Tue, 02/21/2012 - 10:06am
KRYSTAL GABERT, Editor, Food Manufacturing

By KRYSTAL GABERT, Editor, Food Manufacturing

Krystal GabertAt a time when many businesses — especially those in the manufacturing sector — are hurting, facing employee layoffs and severe cutbacks, companies in the food industry are faring better. As 2010 data is released, it paints a picture of a fairly resilient industry, one not as vulnerable to the whims of consumers or the general state of the economy. An article from Bloomberg News ranks food as one of the strongest industry segments contributing to the steady (if slow) recovery of the U.S. economy.

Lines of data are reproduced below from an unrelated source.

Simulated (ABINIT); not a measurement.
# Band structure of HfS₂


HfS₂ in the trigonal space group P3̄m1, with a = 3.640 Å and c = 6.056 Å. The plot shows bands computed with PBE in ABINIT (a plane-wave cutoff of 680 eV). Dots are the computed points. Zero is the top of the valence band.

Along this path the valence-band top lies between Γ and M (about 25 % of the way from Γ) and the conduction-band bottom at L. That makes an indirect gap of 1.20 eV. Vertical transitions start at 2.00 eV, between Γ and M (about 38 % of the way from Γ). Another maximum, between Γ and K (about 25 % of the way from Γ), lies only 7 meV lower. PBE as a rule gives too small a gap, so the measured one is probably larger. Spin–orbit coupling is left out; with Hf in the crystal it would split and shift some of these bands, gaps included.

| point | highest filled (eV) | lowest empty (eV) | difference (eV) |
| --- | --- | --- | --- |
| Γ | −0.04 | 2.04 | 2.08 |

But despite the overall health of the industry, a December survey of executives from major food companies suggests that change is afoot. The survey — conducted by Deloitte, a professional services organization — reveals that customer brand loyalty may be eroding. Deloitte reports that “about nine in 10 respondents agree that consumers are more open to trying store brands than they were two years ago.” While it’s easy to chalk up this brand shift to a shaky economy, manufacturers and retailers aren’t so sure. The report shows that only “two in 10 respondents from consumer product companies agree that consumers will shift back to national brands when the economy improves.”

Take, for example, a company like Lakeside Foods, which has found great success in the private label business, forgoing its own brand altogether and making food products packaged as store brands for major retailers across the country. But for established companies with branded products already on shelves, there is still room in the private-label game.

As I have traveled the country visiting food-processing facilities and speaking with you, I’ve begun to notice a trend. Most of the midsized processing facilities I visit produce a combination of branded and private-label products. In many cases, the products produced for private-label customers are similar to the ones being produced as branded products, thus requiring only minor adjustments in the processing line.

Processing in such a way can offer security and stability to manufacturers as consumers’ attitudes about store-brand products continue to evolve. If demand for store brands rises, taking market share from commercially branded products, a processor with a foot in each business would remain steady. By offering both branded and private-label products, a food-manufacturing company can cover the field of choices for a specific product, giving consumers options without the risk of losing them in the process.

The Deloitte report notes that “only one in five respondents agree that consumers believe store brands are manufactured by traditional national brands.” If this industry perception of consumer knowledge about store brands is correct, private label business has nowhere to go but up. Already buying store brands in record numbers, consumers are likely beginning to realize that the quality of the products is similar to the branded products they are used to purchasing.

Consumers will always have their pet brands and favorite treats, but as they embrace their ability to choose alternative (and less expensive) options, manufacturers will be there to meet such demand. Or it will be met by someone else.